Tuesday, May 1, 2007

Sleeping with the Enema


Jess and I have a rule. We call it "Die in Car Crash/Die in Sleep". Basically, it means we don't part company or go to sleep angry with one another. 'Cause who knows when one of us might get hit by a city bus or choke in the night on our vomit? (Choking on someone else's vomit, while possible, is not likely to happen in one's sleep.)

Did we break our rule last night? Jess got home around 7:30, about twelve hours after he left for work. His nourishment for the day had been a six-ounce can of V-8. I began to prepare dinner, which was improvisational to say the least. I wasn't sure exactly what I was doing with the ingredients on hand. I began a series of starts and stops. Do I grill the beef or saute it? Corn or flour tortillas? I was twitching like an epileptic under a strobe light.

Jess' blood sugar must have been lower than my blood alcohol content was high. He lit gas burners underneath empty pots and pans and flailed his arms about wildly. With my typical degree of composure, I screeched "Wait a minute!" Jess said "Fine!" and stormed off. I continued making dinner which was excellent, I must say. But I didn't say anything and he didn't say anything.

Jess cleared our plates and I stayed seated. He sat down at the computer to do some work or perhaps cruise around on Manhunt.com. I fell asleep on the couch. Jess cleaned the kitchen, and sometime after 10:00, roused me from the couch to get into bed. Not another word was said.
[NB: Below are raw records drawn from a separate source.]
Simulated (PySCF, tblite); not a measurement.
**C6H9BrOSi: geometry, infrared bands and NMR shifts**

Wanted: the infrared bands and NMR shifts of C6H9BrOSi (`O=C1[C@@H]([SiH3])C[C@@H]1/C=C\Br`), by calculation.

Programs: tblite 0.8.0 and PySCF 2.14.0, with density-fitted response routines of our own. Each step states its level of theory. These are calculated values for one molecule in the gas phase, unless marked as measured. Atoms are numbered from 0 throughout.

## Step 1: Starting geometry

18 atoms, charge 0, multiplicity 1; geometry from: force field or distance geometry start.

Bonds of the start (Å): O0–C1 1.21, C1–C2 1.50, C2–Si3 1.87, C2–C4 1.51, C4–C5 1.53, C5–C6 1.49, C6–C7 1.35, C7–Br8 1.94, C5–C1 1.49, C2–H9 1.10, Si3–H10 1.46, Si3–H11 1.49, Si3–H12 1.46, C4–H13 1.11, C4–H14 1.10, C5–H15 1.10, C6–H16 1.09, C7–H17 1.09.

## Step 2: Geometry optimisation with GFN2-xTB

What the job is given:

But I don't think this was a violation of our rule. We know each other so well by now. Jess needs to be silent when he gets mad. And over the years (seven of them), I have learned to repress my innate need to "TALK ABOUT IT RIGHT NOW!" I know Jess is stressed out right now because of work. And Jess knows I was right. I woke up this morning at 5:15. I kissed him on the cheek like I always do. He made a smooch noise, half asleep like he always does. And just now as I am writing this, he comes into the room and sits on my lap. I wrap my arms tightly around him; rest my chin on his shoulder; wrap my legs around his. And we are best friends again, just like we always are.

3 comments:

Anonymous said...

Wonderful . . . wonder filled . . . you KNOW how jealous I am of what you have!!! Seriously though, you guys 'get it'. Many of us get IT much of the time, but few of us truly 'get it'. You also know I'm one of your (the-two-of-you-as-'one') biggest fans. Keep up the good work. Sure, having a natural rhythm and affinity go a long way to making it simpler, but, honey, it's still work. Congrats surviving the seven year itch!

Anonymous said...

Steve and I used to have that rule too, then we realized sometimes if you go to sleep when you wake up the next day you realize how silly the arguement is and by going to sleep you saved hours of argueing.

Anonymous said...

First: nice picture! Second: It's a damn good rule to go by.

The approach to anger - especially when it's not to do with your relationship - is always awkward because of differences in personality, quirks, and damned annoying habits.

All in all, it calls for understanding when to be there and when to give space.

Arguments that are about *each other* strike me as a different beast... but still tricky.